Over time, historical events may become received fact in the popular imagination. Myths surrounding the lead-up to the outbreak of world war in the Far East and Pacific are one key example.
Probably the most prominent popular belief today maintains that pre-war Hong Kong was governed and garrisoned by a clutch of blimpish colonial stereotypes, straw men with no clue about events taking place in the wider world. In tragic consequence of their ignorance and complacency (as we have been led to believe), Hong Kong was caught catastrophically by surprise when the Japanese finally struck. The territory was also seen as a small outpost of British rule, and of insignificant strategic value in terms of broader global strategic objectives.
Nothing could be further from the truth, according to Franco David Macri. Hong Kong's logistics networks, port and railway facilities and overall trade and transport role, in terms of broader imperial strategy for Britain, Japan, the US and rising Pacific nations such as Canada, are comprehensively considered.

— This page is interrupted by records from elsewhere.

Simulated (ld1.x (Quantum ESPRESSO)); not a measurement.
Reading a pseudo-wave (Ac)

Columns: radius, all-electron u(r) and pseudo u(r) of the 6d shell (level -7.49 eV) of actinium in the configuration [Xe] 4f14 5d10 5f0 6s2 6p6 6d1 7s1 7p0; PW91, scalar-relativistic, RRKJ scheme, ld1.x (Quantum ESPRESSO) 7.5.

Research and serious scholarship aside, Macri deftly manages the unusual: most published works recycled from their authors' initial PhD theses (Macri took a doctorate in history at the University of Hong Kong) are dry and often turgid to the point of indigestibility. This solid work is eminently readable and so merits an essential place in any serious Hong Kong studies collection.
Specialists in the areas of military and diplomatic history or Far Eastern intelligence networks will read it with profit, and lay readers will find most of their previously held assumptions debunked. Clash of Empires in South China is essential reading for anyone who wants to better understand Hong Kong's vital strategic role in China in the late 1930s as the war with Japan steadily gathered pace.